Review: Tacos El Pastor

Tacos El Pastor ★★★★☆

Helen Graves
By Helen Graves Last edited 88 months ago

Last Updated 20 December 2016

Review: Tacos El Pastor Tacos El Pastor 4
Looking out into Borough Market from Tacos el Pastor.

We told you 2017 would be the year of Mexican food but it turns out London couldn’t wait to get started. Taquerias have started opening all over town, which means that we are, at this moment, comprised of approximately 95% corn tortilla. You see, when we say there’s a Mexican wave, we mean there’s a flurry of new restaurants serving the authentic Mexican food we’ve been waiting for. Yes, Wahaca did a great job of introducing the UK to flavours beyond Tex-Mex but it’s about time we started seeing proper, nixtamilised corn tortillas, achiote stained meat, and salsas infused with the smoke and depth of dried chillies.

Aguachile de camaron - Sinaloa prawn-serrano ceviche served with totopos.
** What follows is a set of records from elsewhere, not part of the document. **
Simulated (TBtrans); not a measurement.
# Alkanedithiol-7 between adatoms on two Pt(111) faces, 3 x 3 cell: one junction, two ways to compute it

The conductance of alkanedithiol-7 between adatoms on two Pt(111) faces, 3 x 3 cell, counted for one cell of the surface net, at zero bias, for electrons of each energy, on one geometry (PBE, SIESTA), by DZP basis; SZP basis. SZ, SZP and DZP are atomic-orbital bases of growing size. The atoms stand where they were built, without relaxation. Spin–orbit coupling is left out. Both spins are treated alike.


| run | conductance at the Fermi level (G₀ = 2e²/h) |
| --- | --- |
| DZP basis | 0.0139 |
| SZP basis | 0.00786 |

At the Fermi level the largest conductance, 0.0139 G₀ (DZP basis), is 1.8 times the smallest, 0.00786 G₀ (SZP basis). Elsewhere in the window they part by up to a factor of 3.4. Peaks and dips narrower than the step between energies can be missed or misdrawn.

Tacos El Pastor has all of these things. It was always going to be good, coming from the Hart brothers, who opened the peerless Barrafina, bringing excellent tapas to London while simultaneously introducing us to a whole new way of eating dinner (queueing for it while getting tipsy, eating croquetas then sitting at a bar watching chefs cook flawless, expensive food).

El Pastor is in an archway on Borough Market’s Stoney Street, where metal shutters clatter upwards to reveal a canteen/restaurant/bar, which invites you to make it whatever you want. Lean on tilted cushions at the front to inhale a few tacos before shopping, be absorbed into the back at long communal tables, near the kitchen, or do what we did, and linger at the bar, order the whole menu and make new best friends with a random lady who went on tour with the Rolling Stones and used to attend Christmas parties at The Pentagon.

Taco al pastor - 24 hour marinated pork shoulder with caramelised pineapple, guacamole taquero, white onion and coriander.

Corn tortillas can be a shock to the uninitiated, and the flavour is sometimes described as 'soily', but once you fall for them, the addiction is hopeless. At Tacos El Pastor they come in both blue and yellow varieties, filled with the true flavours of Mexico. All the tacos are the real deal, including the signature al pastor, a shawarma-style grilled meat introduced to Mexico by the Lebanese. Pork is cooked on an upright spit, rubbed with dried chillies, their flavours ranging from citrus through to chocolate, stained red with achiote, an annatto seed paste with spices.

Carnitas - confit pork, cuerito and bone marrow, for piling into tacos.

Everything sings and dances with vivid, sun-drenched flavours; highlights were tender, fatty short ribs with guajillo (a deeply aromatic chilli), pineapple salsa and pink pickled onions. Carnitas is confit pork with lip sticking, gelatinous cuerito (pig skin), bone marrow, chicharron (famously fluffy pork scratchings sold as twisted honeycomb sheets on the streets of Mexico), and ‘salsa especial’. To be honest, all the salsas are especial, some deep red and smoky (chili de arbol), some bright green and fresh, some eye watering but addictive (habanero and pineapple).

Carnitas on a blue corn taco with chicharron and salsa.

Seafood dishes seem to skip in the mouth, so clean and bright with herbs, they speak of relief from sweaty Mexican summers, not a windy lunchtime in Borough. Beers are available straight up or ‘michelada’ which means served in a glass with spiced lime juice and a salted rim. Again: bring on the summer. We sink these, plus a couple of markedly different and interesting mezcals and feel so good about life that it’s time for dessert. Palate cleansing pineapple with chilli and mint is followed by a kind of house made Bounty Bar, reminiscent of the chocolate-covered coconut ice of our childhood.

Palate cleansing pineapple.

There’s just so much to love about Tacos El Pastor – the food straight from the streets of Mexico that gets you so messy and full and grinning like an idiot. What we love is how they’ve gone all out, devoting a whole mezzanine level to grinding corn and making tortillas, and hiring chefs from ‘Mexico’s best taco restaurant’ to make sure the food tastes right; it’s the kind of attention to detail we expect from these restaurateurs and they haven’t let us down. Go, perch, bury yourself elbow deep in the (perhaps) unfamiliar flavours of this exciting cuisine. Just go early or be prepared to queue because, guess what? You can’t book. This is London, after all, and anyway, it’s all part of the show. Encore.

Tacos El Pastor, 7a Stoney Street, SE1 9AA. Open Mon - Sat 12-3pm, 6-11pm.